Ousman Sonko said “the experience of West African states emerging from conflict over two decades has shown that security is a prerequisite for economic and social development and regional integration and it is also acknowledged that security can only be ensured through democratic control of the security sector.”
He made these comments while opening a two- day high level inter-governmental experts meeting on the review of Economic Community of West African States (Ecowas) regional framework on security sector reform and governance. The document finalised in Banjul during the two-day synergy will be presented to Ecowas Council of Ministers for approval paving the way for its implementation in the sub-region.
The minister described the document as “timely given the formidable political and security challenges confronting the sub region”.
“The 2001 Protocol on Democracy and Good Governance of Ecowas constitute the bedrock for the civilian control of the armed forces and security services in the region. Rendering the security sector more efficient and more accountable to the democratic institutions is a sine qua non for enhancing the provision of security to citizens,” Minister Sonko, one of the longest serving Interior ministers in the sub-region told the delegates.
Gambia on security reforms
The minister informed the security experts meeting that The Gambia under President Jammeh has embarked on security sector reforms by mainstreaming gender in the sector’s development.
“Thus, we are coming up with measures to promote the equal representation of men and women in the security institutions. The Gambia Police Force has introduced a human rights unit and a code of conduct is also being drafted for the police and other security institutions all geared towards making them accountable to the citizens.” he noted.
“Building an accountable, responsive and capable security services should remain a priority to all Ecowas members states, so that everybody live under a safe, tranquil and stable environment. The linkage between effective and democratically governed security sector is an essential element for the integration of Ecowas states,” he said.
Speaking earlier, Lt Col Abdourahmane Dieng, head of division, regional security at Ecowas Commission, who stepped in for Ecowas chief on political affairs, peace and security said: “The development of this document is timely, given that our region is facing many political, security and humanitarian challenges resulting from internal conflicts. The recent examples of Mali, and Guinea Bissau give credence to the urgency that should be accorded in the development of such a document.

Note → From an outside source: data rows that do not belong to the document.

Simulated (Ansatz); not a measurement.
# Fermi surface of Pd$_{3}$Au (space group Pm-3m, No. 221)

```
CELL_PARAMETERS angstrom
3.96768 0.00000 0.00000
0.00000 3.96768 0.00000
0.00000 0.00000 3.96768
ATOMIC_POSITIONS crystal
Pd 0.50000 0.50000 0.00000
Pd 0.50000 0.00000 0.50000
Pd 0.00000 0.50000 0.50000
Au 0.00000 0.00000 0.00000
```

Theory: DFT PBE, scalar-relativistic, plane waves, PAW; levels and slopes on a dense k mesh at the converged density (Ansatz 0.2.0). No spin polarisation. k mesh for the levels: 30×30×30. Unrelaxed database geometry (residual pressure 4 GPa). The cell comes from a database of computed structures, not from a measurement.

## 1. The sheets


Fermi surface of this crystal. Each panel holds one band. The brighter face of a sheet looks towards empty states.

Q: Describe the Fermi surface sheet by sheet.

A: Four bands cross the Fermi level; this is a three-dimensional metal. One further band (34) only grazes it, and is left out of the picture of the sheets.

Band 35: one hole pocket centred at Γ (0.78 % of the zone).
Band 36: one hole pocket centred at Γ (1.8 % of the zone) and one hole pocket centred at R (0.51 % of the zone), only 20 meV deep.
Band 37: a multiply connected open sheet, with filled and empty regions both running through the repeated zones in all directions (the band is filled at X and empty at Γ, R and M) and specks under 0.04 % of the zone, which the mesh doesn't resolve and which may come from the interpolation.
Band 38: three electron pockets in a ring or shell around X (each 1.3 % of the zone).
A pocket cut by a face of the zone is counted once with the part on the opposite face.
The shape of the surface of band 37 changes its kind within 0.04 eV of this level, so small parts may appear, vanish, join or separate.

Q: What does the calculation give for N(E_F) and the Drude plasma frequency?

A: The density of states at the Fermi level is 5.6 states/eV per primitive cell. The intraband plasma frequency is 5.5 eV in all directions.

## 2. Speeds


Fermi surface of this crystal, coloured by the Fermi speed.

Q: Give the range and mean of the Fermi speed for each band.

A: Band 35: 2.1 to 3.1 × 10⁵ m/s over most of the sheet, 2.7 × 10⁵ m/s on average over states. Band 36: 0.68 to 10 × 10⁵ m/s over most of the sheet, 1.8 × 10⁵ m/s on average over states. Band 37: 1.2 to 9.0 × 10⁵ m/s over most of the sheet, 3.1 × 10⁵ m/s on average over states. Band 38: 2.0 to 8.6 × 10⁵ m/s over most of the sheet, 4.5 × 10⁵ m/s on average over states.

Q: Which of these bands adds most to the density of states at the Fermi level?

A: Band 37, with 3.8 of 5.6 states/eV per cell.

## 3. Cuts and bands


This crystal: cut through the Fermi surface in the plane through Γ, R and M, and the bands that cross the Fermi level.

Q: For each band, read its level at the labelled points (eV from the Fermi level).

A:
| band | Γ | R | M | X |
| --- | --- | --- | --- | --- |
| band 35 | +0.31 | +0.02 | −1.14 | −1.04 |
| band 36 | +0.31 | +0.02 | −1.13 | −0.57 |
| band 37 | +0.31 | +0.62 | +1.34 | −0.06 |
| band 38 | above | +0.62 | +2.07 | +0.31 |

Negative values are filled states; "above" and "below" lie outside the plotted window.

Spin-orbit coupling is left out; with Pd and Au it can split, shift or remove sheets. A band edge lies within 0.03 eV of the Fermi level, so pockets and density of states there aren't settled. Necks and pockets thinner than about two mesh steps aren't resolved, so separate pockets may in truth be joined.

“The role of Ecowas has thus become crucial to assist member states to prevent, anticipate, prepare and respond better and faster to issues that could challenge security and stability of the region adding that the document examines and recognises that governance and human security are at the core of the regional strategy which aims at making security a regional public good and essential services to citizens, as well as a vital element in achieving sustainable development.”